Missed loop vectorization in `add_fixed` example.

The [`add_fixed` example](https://github.com/gendx/paralight/blob/4613509cdc52847e11e292863486d7bcd97437a6/examples/add_fixed.rs) adds two slices element-wise using Paralight in `RangeStrategy::Fixed` mode. This means that each thread should simply process a triple of fixed sub-slices serially, and the per-thread compiled code should be similar to the [`add_serial` example](https://github.com/gendx/paralight/blob/4613509cdc52847e11e292863486d7bcd97437a6/examples/add_serial.rs).
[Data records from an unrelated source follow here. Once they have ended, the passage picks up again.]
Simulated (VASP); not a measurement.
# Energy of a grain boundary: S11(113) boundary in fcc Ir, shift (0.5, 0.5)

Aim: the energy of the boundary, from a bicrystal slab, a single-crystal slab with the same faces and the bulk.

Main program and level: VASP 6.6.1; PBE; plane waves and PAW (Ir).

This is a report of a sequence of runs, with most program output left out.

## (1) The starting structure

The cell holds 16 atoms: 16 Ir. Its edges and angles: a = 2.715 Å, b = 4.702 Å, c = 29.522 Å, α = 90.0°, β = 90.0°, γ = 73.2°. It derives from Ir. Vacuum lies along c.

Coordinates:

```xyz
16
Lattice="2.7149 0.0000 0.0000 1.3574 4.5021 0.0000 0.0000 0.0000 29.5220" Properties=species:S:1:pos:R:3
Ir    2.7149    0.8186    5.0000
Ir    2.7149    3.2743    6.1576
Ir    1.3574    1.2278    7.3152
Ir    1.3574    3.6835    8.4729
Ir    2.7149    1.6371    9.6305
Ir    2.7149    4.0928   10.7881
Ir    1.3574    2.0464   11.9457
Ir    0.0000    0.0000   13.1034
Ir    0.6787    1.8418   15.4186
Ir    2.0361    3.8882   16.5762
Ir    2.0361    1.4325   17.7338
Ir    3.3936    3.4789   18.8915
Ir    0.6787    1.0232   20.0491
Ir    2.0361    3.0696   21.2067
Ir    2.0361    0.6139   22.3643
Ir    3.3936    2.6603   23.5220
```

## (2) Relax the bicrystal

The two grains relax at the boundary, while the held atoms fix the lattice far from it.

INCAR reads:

However, in practice the fully serial example is compiled into a vectorized loop using SIMD instructions, while the Paralight example is compiled into a more naive element-by-element loop. This leaves a lot of performance on the table, as the additional speed offered by multi-threading with Paralight is counter-balanced by the lack of vectorization (depending on the number of threads and number of SIMD lanes).

Ideally, the Paralight code should benefit from both multi-threading and vectorization, especially with `RangeStrategy::Fixed`.

**Note**: This observation applies to this specific simple example, so the risk of Paralight code being under-optimized should be lower for more complex loops.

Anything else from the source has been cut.